Life Shrinks Or Expands In Proportion To One's Courage*

Wednesday, August 13, 2008 0 comments
Or, in my case, waistlines shrink or expand in proportion to the food one shoves down one's gullet blah blah blah.

Yeah, so I lost the 9 pounds and then MFDC and I went on a food binge that I can only justify by classifying it as training for our honeymoon, which will find us supported mostly by elastic waistbands and flowy dresses. I'll leave it up to your imagination who will be wearing what. That is, when we're not nekkid. Tee hee.
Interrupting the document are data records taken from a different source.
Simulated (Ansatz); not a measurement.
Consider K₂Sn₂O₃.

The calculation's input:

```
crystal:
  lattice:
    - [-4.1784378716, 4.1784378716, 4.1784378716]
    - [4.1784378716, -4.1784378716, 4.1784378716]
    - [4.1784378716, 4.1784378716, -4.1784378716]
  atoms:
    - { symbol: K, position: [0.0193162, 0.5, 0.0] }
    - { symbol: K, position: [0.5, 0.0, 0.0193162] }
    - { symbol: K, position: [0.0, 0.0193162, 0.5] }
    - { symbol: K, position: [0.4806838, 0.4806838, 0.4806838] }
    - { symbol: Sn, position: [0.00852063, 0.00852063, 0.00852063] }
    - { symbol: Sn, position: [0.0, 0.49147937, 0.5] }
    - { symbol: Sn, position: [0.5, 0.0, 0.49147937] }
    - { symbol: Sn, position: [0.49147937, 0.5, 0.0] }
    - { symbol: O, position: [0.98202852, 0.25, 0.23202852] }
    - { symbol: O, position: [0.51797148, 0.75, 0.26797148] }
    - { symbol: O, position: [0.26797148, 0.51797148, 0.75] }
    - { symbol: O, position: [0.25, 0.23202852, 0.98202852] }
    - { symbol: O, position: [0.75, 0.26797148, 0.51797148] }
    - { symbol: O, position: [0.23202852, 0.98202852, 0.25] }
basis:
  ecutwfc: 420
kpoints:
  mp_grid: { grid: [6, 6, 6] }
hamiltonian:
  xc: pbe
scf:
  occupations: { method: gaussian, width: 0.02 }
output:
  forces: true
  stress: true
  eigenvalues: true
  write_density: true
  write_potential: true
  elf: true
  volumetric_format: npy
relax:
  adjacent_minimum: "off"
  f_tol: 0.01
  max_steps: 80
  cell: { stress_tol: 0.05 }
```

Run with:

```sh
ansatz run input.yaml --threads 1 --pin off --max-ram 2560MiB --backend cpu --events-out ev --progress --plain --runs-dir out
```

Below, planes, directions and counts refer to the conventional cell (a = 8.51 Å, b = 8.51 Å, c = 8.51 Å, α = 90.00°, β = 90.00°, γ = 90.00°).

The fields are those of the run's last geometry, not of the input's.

So, yeah, so I regained the 9 pounds I lost. And then my body totally put me through a lot of shit in protest to the gluten I was heaping into it. Pain. Pain and gas. Lots of gas. I tried to take on South Beach Phase 1 again, but I decided life without fruit is not worth living, so I modified it to include my morning, gluten-free cereal and fruit.

And since then, I have lost 6 pounds. So, if you're keeping track, that's why my tracker has been all over the place.

In other news, in less than 3 months, I will be joined in holy matrimony to the MFDC foreves and I gotta say, I'm pretty pumped.

People keep asking me 1.) how the wedding plans are coming with an underlying tone of "Dude, you MUST be freaking the fuck out" and 2.) do I plan to have babies with an underlying tone of "You do realize you'll need to cut back on the caffeine, right?"

I try to mix up my responses just so I don't get bored answering the same questions over and over again. The wedding plans are moving on target and yes, the Goddess willing, there will be Certalettes in the not-overly-distant future. One thing at a time, folks!

Mental health-wise, I have my good days and bad days, just like everyone else. It's usually directly tied to what I eat. If I eat shitty food, I feel shitty. IMAGINE THAT? I'm like a goldfish with this information, though. So every time I go through it and realize that I feel like shit because I've been eating shit (not literally), it's like an epiphany on auto-refresh.

I'm settling into my "new" position here at work, which is nice. It was hectic for a while. Especially because I was doing a lot of extra doggysitting and babysitting when my workload exploaded, but the dust is settling, which leaves me spare time and bandwidth for things like updating my blog and going back and forth incessantly about chair covers and menu cards.

So there it is. An update of sorts. Still plugging along, waiting for the day when I meet this juicy specimen at the end of a very short aisle:

Dan Haircut

Hands off, bitches! He's mine!

* Anais Nin said that. I am not that deep.